The Last Game of the PawSox Season: Epilogue.

Here's a story you never asked for.

That last PawSox game, the one where they played the Durham Bulls and started Charlie Haeger. Bad idea, right? No offense, Haegs. But it didn't look good.

I invited someone to the game with me, but she called me and asked, "Is it okay if I don't go?"

Yes, it's okay, I usually go to games alone anyway. But that night I could have used a chaperone.

It started when Haeger started giving up runs in like the second inning. First inning, I don't know, look it up. I knew the game was going to suck so I started for real drinking. Stayed for the whole thing, decided I needed to talk to some of the players after the game so I headed down to the sawhorses.

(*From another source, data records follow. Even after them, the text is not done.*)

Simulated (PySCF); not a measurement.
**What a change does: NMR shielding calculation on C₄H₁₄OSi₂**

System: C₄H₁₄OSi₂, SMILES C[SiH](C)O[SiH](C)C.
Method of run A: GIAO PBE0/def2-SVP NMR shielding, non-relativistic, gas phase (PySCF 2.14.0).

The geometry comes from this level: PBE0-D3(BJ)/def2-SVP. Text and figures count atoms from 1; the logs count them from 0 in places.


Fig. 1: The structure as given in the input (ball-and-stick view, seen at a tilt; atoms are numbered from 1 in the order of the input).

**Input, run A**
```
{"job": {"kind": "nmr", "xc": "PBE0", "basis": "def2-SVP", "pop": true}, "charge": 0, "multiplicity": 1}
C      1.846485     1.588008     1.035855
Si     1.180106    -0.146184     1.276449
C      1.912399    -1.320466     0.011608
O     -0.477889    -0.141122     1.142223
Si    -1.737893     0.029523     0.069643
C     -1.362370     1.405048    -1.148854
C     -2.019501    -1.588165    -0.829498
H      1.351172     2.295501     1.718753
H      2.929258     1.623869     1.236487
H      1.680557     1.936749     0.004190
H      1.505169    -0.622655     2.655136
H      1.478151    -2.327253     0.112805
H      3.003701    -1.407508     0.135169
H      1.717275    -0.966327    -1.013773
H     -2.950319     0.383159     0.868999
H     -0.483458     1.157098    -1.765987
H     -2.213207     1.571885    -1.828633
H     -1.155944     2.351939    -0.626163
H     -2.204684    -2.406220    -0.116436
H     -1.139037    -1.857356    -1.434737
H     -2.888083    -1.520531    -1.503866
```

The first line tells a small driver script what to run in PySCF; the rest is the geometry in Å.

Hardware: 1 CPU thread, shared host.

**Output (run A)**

Hanging out with the usual cast of Pawtucket 'graphers. Waiting. I am... Not drunk, but getting there. I can't help myself, I start talking to the dude next to me who I recognize as a) a season ticket holder and b) a friend of a friend and c) one of the most notorious McCoy Rats around. This guy has a bad reputation with both the players and the regulars and the staff but I am super-gregarious after a few drinks and I just cannot help myself. (In his defense, he was reasonably cordial.) At some point I give him my email and my phone number so he can send me some pictures of the players for my blog.

Waiting. Heiker Meneses comes out and I got inexplicably excited about this. And so, thinking I am clever, shout out something in Spanish that I think is funny. It is not something you should ever say to a stranger. Meneses looked confused and asked, "Why you say that?"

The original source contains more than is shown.